I know the picture is not of that area, but it is one I like, and it’s mine.  It was actually taken in one of the many scenic rest areas in Utah on I-70.  You have no idea, or maybe you do, how hard it is to find open source images of tumbleweeds and tombstones.

Driving the back roads of Texas, is seldom completely boring.  Granted, some times you have to use a little creative thinking, but it can be interesting.  There is always a dilapidated old farm house, ramshackle barns, aging weary windmills, along with the tumbleweeds and tombstones.  I have always been pretty keen on cemeteries and tombstones, (Thank you Gorgeous) and of course tumbleweeds have invariably intrigued me.  At one time I was going to name this blog Tumbleweed Express, but that name was already taken; along with just about every other tumbleweed name you can think of. 

Someday, I’m going to take the extra time and check out some of those cemeteries.  The ones that really intrigue me are the tiny little ones next to an old abandoned church or along the outskirts of a small town.  My curiosity can at times get away from me, and I find myself tempted to stop, but usually I simply don’t have the time.  I guess I will have to plan my trips a little better so I can do my little breaks at some of those cemeteries.  Of course there also the larger ones that have really incredible tombstones, or have an interesting topography.  I would love to spend some time reading the inscriptions, imagining the lives they held, pondering the deaths that befell them.  It is a little hard to explain, and sometimes I think it makes me sound a little nuts, but; I feel an attachment to the spirits of hallowed ground.  I enjoy exploring, listening to the wind whisper, telling their secrets, allowing my mind to wander in the past.

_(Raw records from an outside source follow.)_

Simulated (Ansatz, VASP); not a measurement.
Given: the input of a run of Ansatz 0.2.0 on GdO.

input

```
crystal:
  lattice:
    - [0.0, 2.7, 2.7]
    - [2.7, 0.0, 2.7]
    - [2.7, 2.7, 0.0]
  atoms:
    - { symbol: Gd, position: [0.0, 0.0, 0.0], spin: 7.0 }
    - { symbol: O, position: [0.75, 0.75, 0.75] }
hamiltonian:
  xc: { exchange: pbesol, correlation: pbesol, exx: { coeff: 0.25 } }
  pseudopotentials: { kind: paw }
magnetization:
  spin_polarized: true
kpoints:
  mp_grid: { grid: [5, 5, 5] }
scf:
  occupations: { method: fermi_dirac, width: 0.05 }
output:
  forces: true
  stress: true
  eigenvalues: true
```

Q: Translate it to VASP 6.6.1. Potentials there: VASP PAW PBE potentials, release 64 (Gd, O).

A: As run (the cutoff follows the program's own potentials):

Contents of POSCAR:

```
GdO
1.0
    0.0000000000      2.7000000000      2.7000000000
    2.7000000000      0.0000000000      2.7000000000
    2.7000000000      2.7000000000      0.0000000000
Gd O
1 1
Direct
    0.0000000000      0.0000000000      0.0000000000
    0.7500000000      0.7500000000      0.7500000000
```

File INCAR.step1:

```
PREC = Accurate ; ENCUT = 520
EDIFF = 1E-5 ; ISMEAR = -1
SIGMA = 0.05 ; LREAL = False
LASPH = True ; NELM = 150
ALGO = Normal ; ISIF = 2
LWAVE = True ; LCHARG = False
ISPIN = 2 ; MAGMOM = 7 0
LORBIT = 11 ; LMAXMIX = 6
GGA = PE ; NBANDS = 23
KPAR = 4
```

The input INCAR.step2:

One thing that has always struck me as funny, is that Texas seems to have more historical roadside markers than any other state.  The Chisholm Trail seems to be a very prevalent topic on many of these historical markers.  Yes I have stopped at many to assuage my curiosity and stretch these long lanky legs.  I do find them informative, and sometimes learn a tid bit or two I didn’t know.  I read them whenever I stop at a historical marker, after all someone went through the trouble of putting them out there. 

Well, I guess that is enough for today, I’ll be working on more posts in the near future.  Sorry for the rambling nature of this one, I seem to be getting sidetracked quite a bit today.  I had planed on getting all descriptive of those old farms and windmills, maybe tomorrow.